Substrait: Cross-Language Serialization for Relational Algebra¶
Project Vision¶
The Substrait project aims to create a well-defined, cross-language specification for data compute operations. The specification declares a set of common operations, defines their semantics, and describes their behavior unambiguously. The project also defines extension points and serialized representations of the specification.
In many ways, the goal of this project is similar to that of the Apache Arrow project. Arrow is focused on a standardized memory representation of columnar data. Substrait is focused on what should be done to data.
Why not use SQL?¶
SQL is a well known language for describing queries against relational data. It is designed to be simple and allow reading and writing by humans. Substrait is not intended as a replacement for SQL and works alongside SQL to provide capabilities that SQL lacks. SQL is not a great fit for systems that actually satisfy the query because it does not provide sufficient detail and is not represented in a format that is easy for processing. Because of this, most modern systems will first translate the SQL query into a query plan, sometimes called the execution plan. There can be multiple levels of a query plan (e.g. physical and logical), a query plan may be split up and distributed across multiple systems, and a query plan often undergoes simplifying or optimizing transformations. The SQL standard does not define the format of the query or execution plan and there is no open format that is supported by a broad set of systems. Substrait was created to provide a standard and open format for these query plans.
Why not just do this within an existing OSS project?¶
A key goal of the Substrait project is to not be coupled to any single existing technology. Trying to get people involved in something can be difficult when it seems to be primarily driven by the opinions and habits of a single community. In many ways, this situation is similar to the early situation with Arrow. The precursor to Arrow was the Apache Drill ValueVectors concepts. As part of creating Arrow, Wes and Jacques recognized the need to create a new community to build a fresh consensus (beyond just what the Apache Drill community wanted). This separation and new independent community was a key ingredient to Arrow’s current success. The needs here are much the same: many separate communities could benefit from Substrait, but each have their own pain points, type systems, development processes and timelines. To help resolve these tensions, one of the approaches proposed in Substrait is to set a bar that at least two of the top four OSS data technologies (Arrow, Spark, Iceberg, Trino) supports something before incorporating it directly into the Substrait specification. (Another goal is to support strong extension points at key locations to avoid this bar being a limiter to broad adoption.)
Related Technologies¶
- Apache Calcite: Many ideas in Substrait are inspired by the Calcite project. Calcite is a great JVM-based SQL query parsing and optimization framework. A key goal of the Substrait project is to expose Calcite capabilities more easily to non-JVM technologies as well as expose query planning operations as microservices.

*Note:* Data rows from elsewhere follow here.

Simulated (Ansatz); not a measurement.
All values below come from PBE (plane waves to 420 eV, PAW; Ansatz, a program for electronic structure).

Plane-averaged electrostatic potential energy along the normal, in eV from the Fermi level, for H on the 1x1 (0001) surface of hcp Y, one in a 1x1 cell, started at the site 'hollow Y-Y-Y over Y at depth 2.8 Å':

- Apache Arrow: The Arrow format for data is what the Substrait specification attempts to be for compute expressions. A key goal of Substrait is to enable Substrait producers to execute work within the Arrow Rust and C++ compute kernels.
Why the name Substrait?¶
A strait is a narrow connector of water between two other pieces of water. In analytics, data is often thought of as water. Substrait is focused on instructions related to the data. In other words, what defines or supports the movement of water between one or more larger systems. Thus, the underlayment for the strait connecting different pools of water => sub-strait.